The SmarK Rant for Monday Night RAW – 07.04.94
Taped from White Plains, NY
Your hosts are Gorilla Monsoon & Randy Savage
Jeff Jarrett v. Tatanka
Tatanka attacks to start, perhaps because he’s angry about July 4 and having his land stolen and whatnot. Powerslam gets two. Suplex gets two. JJ takes him down for a headlock and works on that, but Tatanka comes back with his own. He holds onto that while we cut to the table with the announcers talking about all the exciting action of the New Generation. That’s right, you wouldn’t see headlocks from those washed up 80s stars! Jeff finally tosses him to break that headlock, and beats him on the floor. Question: Is Jarrett’s yellow and purple polka dot outfit here objectively one of the worst ever? I’m no scientician, but it’s breaking my brain a little. They continue fighting on the floor and Tatanka gets sent into the post and counted out at 6:13. But Jarrett didn’t come all the way to New York to win by countout! So we restart the match (after Jarrett threatens Savage again to further a feud that never went anywhere) and take a break. Back with Jarrett holding the chinlock and then into a sleeper, as Gorilla does a weird “Do you think his DADDY taught him that one?” aside to Savage, who totally no-sells it. Is THAT where they were supposed to be leading with this, I wonder? A Jarretts v. Poffos rehash? Tatanka makes the comeback with chops for two and a DDT for two. Tatanka goes up with the flying chop for two and Jarrett bails to escape and takes a walk, but Doink chases him back into the ring and Tatanka rolls him up for the pin at 16:13. They did that “JJ gives up the countout win and then blows it” finish around the horn for months until it was a regular thing with him, and then totally reversed the gag at Royal Rumble to subvert expectations. Pretty decent match here. **1/2
The King’s Court with 1-2-3 Kid. Lawler is cheering the Kid on because he wants Bret to lose and be humiliated, but Kid won’t stoop to Lawler’s level and cheat. That Sean Waltman, wholesome and virtuous!

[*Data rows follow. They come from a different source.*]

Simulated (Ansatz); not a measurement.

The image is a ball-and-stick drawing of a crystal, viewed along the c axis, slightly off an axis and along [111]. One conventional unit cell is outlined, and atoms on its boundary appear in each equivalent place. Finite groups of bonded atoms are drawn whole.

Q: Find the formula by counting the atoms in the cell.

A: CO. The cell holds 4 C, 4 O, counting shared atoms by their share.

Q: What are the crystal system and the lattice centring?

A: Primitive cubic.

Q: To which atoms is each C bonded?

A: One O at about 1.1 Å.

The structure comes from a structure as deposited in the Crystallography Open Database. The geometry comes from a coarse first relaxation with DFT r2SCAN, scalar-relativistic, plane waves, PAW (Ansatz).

Jim Neidhart v. Gary Scott
Owen debuts his new gear here, which would last him quite a long time, actually. Neidhart beats on the jobber and hangs him in the Tree of Woe, then goes to the chinlock while Owen rants to the camera. Anvil finishes with the powerslam at 3:47. See, again the advantage of having jobbers around, because otherwise Neidhart would never get a win in his return tour.
Duke Droese v. Iron Mike Sharpe
Sharpe is unable to slam Droese, thus undermining his claim of being Canada’s Strongest Man. Droese takes him down and drops an elbow on the leg, but Sharpe comes back and pounds away on him. Droese runs him into two of the turnbuckles for a 10-count and gets a suplex for two. Sharpe chokes him out and tries a piledriver, but Duke powers out and drops the elbow for the pin at 4:00. Savage dubs it the “high spinning elbow”.
GO GET ‘EM, CHAMP! I’ll let others make the jokes about the kid having tears in his eyes and stuff. My favorite was later on when Diesel was champion and they were making a big deal about how WWF stars always sign autographs, using KEVIN NASH as an example of someone who’s fan friendly.
“The Undertaker” v. Mike Bell
Brian Lee is noticeably shorter than Mean Mark, but he’s definitely got the mannerisms down. However, as a fan this was always as ridiculously confusing angle to me. Like, the announcers treated it like this really was the Undertaker and Dibiase has paid him off or something, but clearly it was a different guy and I could never figure out if we were supposed to know that. Especially when the real one came back. I don’t think they knew either, and that’s probably why it was such a colossal flop of an angle. Anyway, Underfaker goes through the classic stuff, although he does the flying clothesline wrong. Tombstone finishes at 4:00, and when he flips his hair aside to deliver the move you can totally see it’s the wrong guy. Paul Bearer comes out and they act like Undertaker might betray Dibiase, which again is why it was so confusing. Dibiase uses a fist full of cash to sway him back for some reason. What a stupid storyline this all was, and none of it made any sense whatsoever.